Almost all unregulated Exchanges around the world are onboarding clients online with new innovating onboarding softwares. This proces is fast and cheap, but is it also secure?
In the last centuries, our Governments (Democratic chosen) made a lot of rules to avoid scams, we can’t just let those rules at the sideline, almost every rule we have, are there with a reason, and that’s for protecting you from scammers. We’ve put some of those rules from FINRA US below.
What is an AML Compliance Program?
The Bank Secrecy Act, among other things, requires financial institutions, including broker-dealers, to develop and implement AML compliance programs. Members are also governed by the anti-money laundering rule in FINRA Rule 3310. FINRA Rule 3310 sets forth minimum standards for broker-dealers’ AML compliance programs.
Are all broker-dealers subject to the Bank Secrecy Act?
Yes. The Bank Secrecy Act applies to all broker-dealers. There are no exceptions. Firms should recognize, however, that AML compliance programs can and should be tailored to fit their business and risks, considering factors such as size, location, business activities, the types of accounts they maintain, and the types of transactions in which their customers engage.
Does the AML compliance person have to be a registered principal?
Under FINRA rules, a member’s compliance personnel are required to be registered if they are performing a function that expressly requires registration. For instance, FINRA Rule 1220(a)(3) requires that each person designated as a Chief Compliance Officer as specified in FINRA Rule 3130 must register with FINRA as a Compliance Officer. Neither the Bank Secrecy Act nor FINRA Rule 3310 expressly require designated AML compliance persons to be registered with FINRA. To the extent that a designated AML compliance person is engaged in other activities or functions, firms should review the applicable FINRA rules to determine whether such other activities or functions require registration.
While the designated AML compliance person is not required to be a registered person solely as a result of serving that function, some firms may choose to register such individuals. Firms should also note that, regardless of the designated AML compliance officer’s registration status, such individuals are considered associated persons. (See NASD Notice to Members 02-80, fn.5; NASD Notice to Members 06-07.)

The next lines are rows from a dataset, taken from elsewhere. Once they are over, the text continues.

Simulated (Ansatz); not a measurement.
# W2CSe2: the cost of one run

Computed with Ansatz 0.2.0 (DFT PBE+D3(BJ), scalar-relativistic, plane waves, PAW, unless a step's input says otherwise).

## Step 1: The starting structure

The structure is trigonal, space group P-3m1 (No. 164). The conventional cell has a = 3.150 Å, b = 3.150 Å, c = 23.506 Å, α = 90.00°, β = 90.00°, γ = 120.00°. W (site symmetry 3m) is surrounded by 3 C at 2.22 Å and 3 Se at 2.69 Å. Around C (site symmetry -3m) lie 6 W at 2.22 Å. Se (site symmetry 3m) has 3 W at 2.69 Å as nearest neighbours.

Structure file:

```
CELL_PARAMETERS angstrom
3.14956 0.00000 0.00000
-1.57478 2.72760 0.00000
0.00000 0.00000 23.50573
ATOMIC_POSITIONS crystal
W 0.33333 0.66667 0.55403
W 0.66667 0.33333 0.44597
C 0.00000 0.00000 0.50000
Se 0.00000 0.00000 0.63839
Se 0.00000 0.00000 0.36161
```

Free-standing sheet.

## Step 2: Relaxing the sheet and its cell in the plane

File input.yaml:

How long must a firm retain customer identification records?
A broker-dealer must retain records of all of the identification information obtained from the customer for five years after the account is closed. In addition, records made about information that verifies a customer’s identity only have to be retained for five years after the record is made. In all other respects, the records must be maintained pursuant to the provisions of SEC Rule 17a-4. (See NASD Notice to Members 03-34.)
What is a “reasonable time” to verify customers’ identities before or after the customer’s account is opened?
The term “reasonable time” is not defined by the rule. The Adopting Release emphasizes that broker-dealers must reasonably exercise the flexibility to undertake verification before or after an account is opened. The amount of time may depend on various factors, which are part of a firm’s risk assessment.
Verifying an account at a regulated Exchange can take a while, 3 to 30 day’s. But you’ll never have to be concerned about getting rekt. Your transactions in fiat, crypto, NFT’s and security tokens will be secured by those Exchanges. Be Safe ! and chose wise your Exchange.